Subaru-PFS / spt_target_uploader

A web application to validate and upload target lists with pointing simulations for PFS observation
https://pfs-etc.naoj.hawaii.edu/uploader/
MIT License
1 stars 0 forks source link

Memory efficient clustering algorithm #256

Closed monodera closed 2 months ago

monodera commented 3 months ago

Is your feature request related to a problem? Please describe. DBSCAN uses a lot of ram for a dense distribution. If there is a memory-efficient alternative, I'd like to switch to it. For example, ~45k objects in the COSMOS field uses all memory in the server including swaps, so it crashes with memory error.

Describe the solution you'd like Maybe HDBSCAN? I'm not sure.

Describe alternatives you've considered Ask to set more memory on the virtual machine (partly done).

monodera commented 3 months ago

@wanqqq31 Have you ever tested alternative clustering algorithms instead of DBSCAN? It seems to generate a distance matrix and the memory requirement would be up to O(n^2). If there is one providing similar-enough results with less memory usage like O(n) or O(nlogn), I'd like to consider it. I'll also google the possibilities.

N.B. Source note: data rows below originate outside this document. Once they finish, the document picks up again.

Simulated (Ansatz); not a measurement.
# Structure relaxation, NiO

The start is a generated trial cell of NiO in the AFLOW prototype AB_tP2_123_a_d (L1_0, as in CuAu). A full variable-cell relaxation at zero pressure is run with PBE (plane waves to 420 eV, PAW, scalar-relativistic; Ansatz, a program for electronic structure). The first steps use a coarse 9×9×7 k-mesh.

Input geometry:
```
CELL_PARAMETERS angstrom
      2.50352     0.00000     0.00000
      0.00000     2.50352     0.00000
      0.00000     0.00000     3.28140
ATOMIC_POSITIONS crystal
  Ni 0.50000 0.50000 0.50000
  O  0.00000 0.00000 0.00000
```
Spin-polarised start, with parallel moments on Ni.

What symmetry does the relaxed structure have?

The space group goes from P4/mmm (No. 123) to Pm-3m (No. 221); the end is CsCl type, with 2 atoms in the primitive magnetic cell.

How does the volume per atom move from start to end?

monodera commented 3 months ago

I'm working on the issue/256-memory-efficient-clustering-algorithm branch to use HDBSCAN.

wanqqq31 commented 3 months ago

I see, I have not noted this problem before. I will also work on it to find a better algorithm.

monodera commented 3 months ago

I think the current version at the branch above works fine. I've deployed it to the dev URL.